Once a stalwart of the cyclical transportation niche and a bellwether for the broader market, iShares Transportation Average ETF (IYT) sputtered in the first quarter of 2024, signaling a potential correction for the S&P 500. However, within that ETF, one of its largest components, FedEx (NYSE: FDX), defied the trend.
Following a robust third-quarter 2024 report in March, analysts remain optimistic about FDX’s prospects, maintaining a buy rating. The company’s consistent growth forecasts make it an attractive GARP play, especially considering its current undervaluation.
According to Bank of America Global Research, FedEx offers a diverse portfolio of transportation, e-commerce, and business services, operating in four primary segments: FedEx Express, FedEx Ground, FedEx Freight, and FedEx Services. With a global reach spanning over 220 countries, the company provides comprehensive transport and supply-chain solutions worldwide.

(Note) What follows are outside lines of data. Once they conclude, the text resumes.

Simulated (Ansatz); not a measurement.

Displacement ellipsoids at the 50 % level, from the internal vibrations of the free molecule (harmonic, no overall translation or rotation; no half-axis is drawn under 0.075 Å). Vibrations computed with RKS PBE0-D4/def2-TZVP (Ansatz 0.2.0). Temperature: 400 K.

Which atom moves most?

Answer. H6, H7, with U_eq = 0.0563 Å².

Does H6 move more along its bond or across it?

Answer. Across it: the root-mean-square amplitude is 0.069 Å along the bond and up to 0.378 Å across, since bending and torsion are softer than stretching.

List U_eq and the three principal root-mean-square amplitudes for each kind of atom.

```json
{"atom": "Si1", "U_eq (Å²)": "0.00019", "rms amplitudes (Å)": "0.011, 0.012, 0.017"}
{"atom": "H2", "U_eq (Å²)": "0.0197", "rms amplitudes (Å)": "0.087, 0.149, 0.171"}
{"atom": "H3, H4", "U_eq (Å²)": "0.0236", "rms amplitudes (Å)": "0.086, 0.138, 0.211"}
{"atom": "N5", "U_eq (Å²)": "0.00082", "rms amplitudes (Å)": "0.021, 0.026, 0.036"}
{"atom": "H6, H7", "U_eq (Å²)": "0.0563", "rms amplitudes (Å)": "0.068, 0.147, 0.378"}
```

In March, FDX reported a solid third-quarter performance. Non-GAAP earnings per share (EPS) of $3.86 surpassed estimates of $3.48, although revenue of $21.7 billion slightly missed consensus, declining 2% year-over-year. Despite the revenue shortfall, the company’s cost-savings program remained a key focus. A 13% year-over-year jump in net earnings puts FDX on track to achieve its $1.8 billion expense reduction goal for fiscal year 2024.
Wall Street responded positively to these results, with shares climbing 7.4% in the following session. Analysts currently anticipate operating EPS of $5.38 for the upcoming June earnings announcement, representing a 9% year-over-year increase. The options market indicates potential stock price volatility of around 4.8% following the earnings release.
Valuations remain favorable for FDX. Analysts at BofA expect earnings to increase by approximately 20% in fiscal year 2024, with per-share profits continuing to rise through 2026. The Seeking Alpha consensus forecast aligns with this growth trajectory, projecting operating EPS to potentially surpass $21 in the next 12 months.
Revenue is likely to remain below prior-year levels in 2024, but positive momentum is anticipated in the following years. Dividends are forecast to increase to $5.40 next year and remain stable thereafter. The company’s low enterprise value to earnings before interest, taxes, depreciation, and amortization (EV/EBITDA) ratio and strong free cash flow suggest that the recent earnings volatility may be subsiding.
Historically, FDX has traded with a mid-teens multiple, and its current forward non-GAAP price-to-earnings (P/E) ratio remains slightly below that average. Applying a conservative 15x P/E multiple to the anticipated $21 of operating EPS over the coming 12 months suggests a fair value of approximately $315 per share, indicating that FDX is currently undervalued.
In comparison to industry peers, FDX boasts a middling valuation rating, while its recent growth trajectory has been relatively weak. However, the company’s ongoing cost-cutting initiatives and focus on margin improvement are expected to lead to a significant increase in earnings by 2026. Profitability trends remain robust, as evidenced by Seeking Alpha’s A+ Quant Factor Grade, and sell-side EPS revisions have recently turned positive.
Technically, FDX appears poised for further growth. The stock has recently filled both a downside and earnings-related gap, indicating a potential reversal of the recent downtrend. Moreover, shares have successfully defended a convergence of moving average support points, with both the 50-day and 200-day moving averages trending upwards. A bullish golden cross pattern, which occurs when the 50-day moving average crosses above the 200-day moving average, took place earlier this month, providing further technical support.
Overall, FedEx presents a compelling investment opportunity. The company’s solid growth prospects, combined with its current undervaluation and favorable technicals, make it an attractive buy. Investors seeking exposure to the transportation sector should consider FDX as a top pick.